You've got a PDF that's really a picture — a scanned report, a photo of a page, a screenshot, maybe some handwritten notes — and you want an AI to read it and answer questions. Whether that works depends a lot on what kind of image it is. Printed text in a scan is one problem; cursive handwriting is a much harder one. This guide sorts out what AI can reliably read today, where it struggles, and how to turn an image-based PDF into answers you can actually check.
First, the distinction that matters
"Can AI read my scanned PDF" and "can AI read my handwriting" are two very different questions, because the underlying technology — OCR, optical character recognition — is far better at one than the other.
- Printed text in an image — scans, photos of typed pages, screenshots — is what modern OCR does well. Accuracy is high on clean, reasonably sharp images.

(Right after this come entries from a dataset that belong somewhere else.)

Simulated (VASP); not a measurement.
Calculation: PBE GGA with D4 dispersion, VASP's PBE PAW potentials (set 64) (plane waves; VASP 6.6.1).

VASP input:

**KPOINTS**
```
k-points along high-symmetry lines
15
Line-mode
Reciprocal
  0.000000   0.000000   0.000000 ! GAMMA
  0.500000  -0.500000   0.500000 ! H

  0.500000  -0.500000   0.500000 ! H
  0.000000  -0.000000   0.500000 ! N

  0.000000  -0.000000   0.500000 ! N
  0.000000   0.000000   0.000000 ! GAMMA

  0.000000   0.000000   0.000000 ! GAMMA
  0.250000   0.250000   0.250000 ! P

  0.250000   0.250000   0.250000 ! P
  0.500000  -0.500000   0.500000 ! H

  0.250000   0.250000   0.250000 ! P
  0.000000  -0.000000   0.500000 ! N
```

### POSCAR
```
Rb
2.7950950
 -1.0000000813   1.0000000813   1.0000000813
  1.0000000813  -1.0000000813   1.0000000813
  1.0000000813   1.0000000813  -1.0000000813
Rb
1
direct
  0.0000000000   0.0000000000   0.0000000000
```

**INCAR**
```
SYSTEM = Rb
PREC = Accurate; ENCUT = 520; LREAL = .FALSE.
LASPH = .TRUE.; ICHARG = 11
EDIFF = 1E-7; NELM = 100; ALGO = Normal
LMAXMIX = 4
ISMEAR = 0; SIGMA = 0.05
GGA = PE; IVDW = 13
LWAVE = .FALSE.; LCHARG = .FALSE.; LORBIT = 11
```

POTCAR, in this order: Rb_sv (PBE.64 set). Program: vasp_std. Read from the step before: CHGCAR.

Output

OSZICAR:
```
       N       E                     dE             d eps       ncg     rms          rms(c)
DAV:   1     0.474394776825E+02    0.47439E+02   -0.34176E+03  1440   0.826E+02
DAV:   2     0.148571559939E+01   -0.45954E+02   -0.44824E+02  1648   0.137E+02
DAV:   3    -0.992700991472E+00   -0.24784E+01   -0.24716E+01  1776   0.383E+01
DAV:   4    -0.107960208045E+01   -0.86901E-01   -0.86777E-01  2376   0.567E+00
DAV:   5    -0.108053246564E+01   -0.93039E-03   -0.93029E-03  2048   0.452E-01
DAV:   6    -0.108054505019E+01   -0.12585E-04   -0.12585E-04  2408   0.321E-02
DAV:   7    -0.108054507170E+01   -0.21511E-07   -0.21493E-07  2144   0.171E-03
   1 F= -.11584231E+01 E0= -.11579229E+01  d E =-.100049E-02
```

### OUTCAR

- Handwriting is a genuinely harder task. Neat block capitals can come through; joined-up cursive, unusual handwriting, or a hurried scrawl are unreliable and vary tool to tool. Specialised handwriting-recognition tools do better than general OCR, but no tool reads messy handwriting as dependably as it reads print.
So the honest answer is: yes for printed text in images, mostly for tidy handwriting, and don't count on it for difficult cursive.
What you can do reliably today
For printed text in scanned or photographed PDFs, OCR turns the image back into real, searchable, quotable text — which is exactly what an AI reader needs to summarise and answer questions. This is the common case: scanned contracts, reports, forms, old documents, photographed pages.
Sidenote handles this end to end. It's a browser reading assistant that OCRs scanned and photographed PDFs (and screenshots) automatically, then lets you summarise and question them — with a twist that matters for image-based files specifically:
- OCR then cite. Once the image is OCR'd, every answer carries a citation to the exact passage, and clicking it scrolls the document to the highlighted sentence.
- Bad reads surface honestly. Because claims are validated against the retrieved text and unmatched ones are dropped, a garbled OCR patch tends to show up as "not found" rather than a confident, wrong answer — which is what you want when the source was an imperfect scan.
Sidenote's strength here is printed text in images. For pages that are mostly handwriting, treat any tool's output as a draft to check, not a clean transcript.
What to reach for when it's mostly handwriting
If the document is genuinely handwritten — meeting notes, a filled-in form, a journal — set expectations accordingly:
- Tidy print handwriting often comes through general OCR well enough to work with. Try it, then verify against the image.
- Cursive or messy handwriting needs a specialised handwriting-recognition tool, and even then you should expect to correct mistakes. There's no tool that reads difficult handwriting as reliably as printed text.
- Either way, verify. The single most important habit with image-based documents is checking the AI's answer against the source — which is far easier with a tool that highlights the exact passage it's quoting.
Printed scans vs handwriting: what to expect
| Source | How well AI reads it | Best approach |
|---|---|---|
| Printed text, clean scan | Very well | OCR + a cited reader like Sidenote |
| Printed text, poor photo | Variable | Improve the image, then OCR |
| Neat block handwriting | Often workable | OCR, then verify every answer |
| Cursive / messy handwriting | Unreliable | Specialised handwriting OCR, expect corrections |
Frequently asked questions
Can AI read handwritten notes in a PDF?
Sometimes. Neat, printed-style handwriting can come through OCR well enough to summarise and question; cursive or messy handwriting is unreliable and usually needs a specialised handwriting-recognition tool, with corrections expected. Always verify the output against the original image rather than trusting the transcript.
Does Sidenote OCR scanned and photographed PDFs?
Yes. Sidenote automatically OCRs scanned PDFs, photographed documents and screenshots so an image-only file becomes readable, summarisable and citable. It's strongest on printed text in images; for pages dominated by difficult handwriting, treat the result as a draft to check. See how to extract text from a scanned PDF.
Why does the AI get some words wrong in my scanned document?
Because OCR is reading pixels, and faint, blurry, skewed, or low-resolution images give it less to work with. Cleaner, sharper scans read far better. When accuracy matters, use a reader that cites the exact passage so you can spot and correct a misread word in one click.